Why is improv so important?
Most classes are filled with structured lessons including barre, technique, and combinations. After all, these are the aspects that make up a great performance and create beautiful dancers.
Yet, sometimes you see the teacher turn on the music and just let the dancers free dance or improv. Sometimes they are given a prompt or guidance. Sometimes the teacher just wants them to do their own thing.
It is one thing to perform a combination of steps and another to improv with the music. They are two different skills that each dancer should have. We have the dancers improv because there are great benefits to it. Here are our five favorites!
1. Boost Confidence
If dancers are only comfortable in predetermined steps and combinations, they’ll likely be insecure when it comes to improvisation. However, pushing through this fear and letting their bodies guide them can often serve as a huge confidence-booster! Dancers develop their own sense of style and learn more about how they express themselves which will give them more confidence when they perform. Improv exercises can also help alleviate fears about making mistakes. When they’re making up steps on the fly, there’s no “right” and “wrong.” Instead, it’s just about being confident and creative while having fun.

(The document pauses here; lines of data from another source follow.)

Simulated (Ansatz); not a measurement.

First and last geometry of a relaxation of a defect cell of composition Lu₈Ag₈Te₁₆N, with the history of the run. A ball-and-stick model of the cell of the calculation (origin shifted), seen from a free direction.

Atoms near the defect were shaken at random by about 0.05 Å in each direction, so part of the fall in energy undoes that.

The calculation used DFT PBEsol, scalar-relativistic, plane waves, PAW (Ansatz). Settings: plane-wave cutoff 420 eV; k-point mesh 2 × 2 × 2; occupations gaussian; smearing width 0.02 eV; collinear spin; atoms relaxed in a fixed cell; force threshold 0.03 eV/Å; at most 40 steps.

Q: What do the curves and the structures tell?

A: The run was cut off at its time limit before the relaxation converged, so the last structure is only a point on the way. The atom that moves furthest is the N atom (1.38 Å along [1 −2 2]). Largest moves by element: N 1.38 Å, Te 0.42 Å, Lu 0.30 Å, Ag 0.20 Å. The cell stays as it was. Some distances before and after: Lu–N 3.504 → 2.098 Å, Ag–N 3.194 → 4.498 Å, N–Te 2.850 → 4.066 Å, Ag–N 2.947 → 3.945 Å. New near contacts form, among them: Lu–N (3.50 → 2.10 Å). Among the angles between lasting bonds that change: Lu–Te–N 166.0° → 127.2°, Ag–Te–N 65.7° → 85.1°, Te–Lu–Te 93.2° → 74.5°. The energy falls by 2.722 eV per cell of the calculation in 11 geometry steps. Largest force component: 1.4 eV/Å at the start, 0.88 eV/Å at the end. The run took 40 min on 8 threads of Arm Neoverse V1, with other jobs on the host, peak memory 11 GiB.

2. Encourage Self-Discovery
Sometimes stepping outside of their comfort zones can help students discover who they are as performers. It’s impossible for dancers to grow if they’re constantly held inside a box. Improv encourages your dancers to spread their wings. When students aren’t solely focused on learning your steps, their minds will be open to all the possibilities that dance offers them. It can help dancers express emotions through movement. It is a great way to let off steam, express joy, or just relax.
3. Improve Musicality
It can be hard to teach dancers about musicality and it can be complicated to explain, especially to tiny dancers. Improvisation can help teachers teach musicality. Dancers have to feel the music and let it guide their steps. They have to listen to the layers and levels of the music and manipulate their dancing to match. It may seem awkward at first and dancers may be uncomfortable, soon they’ll be connecting their movements with the music.
4. Aid Performance Recovery
There are times in every dancer’s career when she misses a step or falls. These moments are embarrassing for any dancer, but what sets the pros apart from the beginners is how they recover. Many times young performers will freeze after making a mistake. Improv can help dancers recover from their mistakes. When dancers are used to going with the flow, they’ll be able to turn a trip into a graceful turn, then get right back into performance. Many times, the audience won’t even notice the misstep if the dancer recovers fluidly.
It's one thing to be taught a series of steps to perform and a completely different skill to just make it up on your own. Improv time should be a completely judgment free zone. Where dancers can twist and turn and try new things with no fear or being wrong. By improvising new and creative movements can be explored that may not have been discovered without the use of improvisation.
It’s also a great way for teachers to see if dancers are able to apply the skills they have learned.
As you can see, both dance teachers and students can benefit from improvisation in class. It helps everyone to think outside the box and continue growing as performers.